In an April 19 USCIS policy alert, USCIS indicated that it was issuing policy guidance confirming that cannabis-related activity, even when it occurs in a jurisdiction where the activity is legal, creates a conditional bar to demonstrating good moral character for the purposes of naturalization. While USCIS has long treated cannabis-related activity as a basis for withholding immigration benefits, this new pronouncement further highlights the complex and uncertain interaction between state and federal laws, and United States immigration law.
According to the USCIS policy, “marijuana remains illegal under federal law as a Schedule I controlled substance regardless of any actions to decriminalize its possession, use, or sale at the state and local level,” a USCIS spokesperson said in a statement. “Federal law does not recognize the decriminalization of marijuana for any purpose, even in places where state or local law does.”
”WHAT IS “CANNABIS-RELATED ACTIVITY”?
Prohibited cannabis-related activity includes possession, prior use, as well as employment or investment in cannabis industry, each of which is deemed a violation of the federal Controlled Substances Act (CSA).
WHAT IS “NATURALIZATION”?
Department of Homeland Security | DHS.gov
Naturalization is the process by which a Permanent Resident (Green Card holder) applies for and ultimately becomes, a United States citizen. Permanent residents can apply for naturalization after five years in permanent resident status, or three years if the permanent resident status is based on marriage to a United States citizen. While there are multiple prerequisites that must be met to naturalize, including physical presence, applicants must also demonstrate that they have “good moral character.”

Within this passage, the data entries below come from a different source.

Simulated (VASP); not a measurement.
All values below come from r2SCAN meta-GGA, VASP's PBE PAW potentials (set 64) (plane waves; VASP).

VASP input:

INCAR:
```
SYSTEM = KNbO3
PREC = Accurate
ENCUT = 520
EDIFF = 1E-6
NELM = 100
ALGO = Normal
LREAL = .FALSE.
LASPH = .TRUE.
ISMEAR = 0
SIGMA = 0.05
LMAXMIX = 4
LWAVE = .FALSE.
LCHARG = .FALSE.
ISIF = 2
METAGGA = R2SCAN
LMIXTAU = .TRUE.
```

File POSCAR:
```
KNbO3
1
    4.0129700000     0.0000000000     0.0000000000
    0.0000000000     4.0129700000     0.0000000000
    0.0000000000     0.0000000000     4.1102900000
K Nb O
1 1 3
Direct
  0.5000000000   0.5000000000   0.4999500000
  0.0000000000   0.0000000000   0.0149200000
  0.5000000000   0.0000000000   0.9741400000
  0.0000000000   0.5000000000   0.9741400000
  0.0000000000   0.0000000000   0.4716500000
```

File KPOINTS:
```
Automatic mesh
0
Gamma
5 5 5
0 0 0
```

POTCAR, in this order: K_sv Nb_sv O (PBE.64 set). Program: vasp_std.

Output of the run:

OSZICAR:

WHAT IS “GOOD MORAL CHARACTER”?
USCIS defines good moral character as “character that measures up to the standards of average citizens of the community in which the applicant resides.” In practice, this means that an applicant for naturalization has not been involved in certain actions that USCIS deems as indicative of lacking good moral character, including: murder, fraud, crimes of moral turpitude, and even involvement in cannabis-related activity. Cannabis-related activity is unique however, because even though it has been legalized at the state level (or national level with respect to Canada), USCIS still views it as an activity showing a lack of moral character because it is illegal under federal law.
HOW DOES CANNABIS-RELATED ACTIVITY CREATE A “CONDITIONAL BAR”?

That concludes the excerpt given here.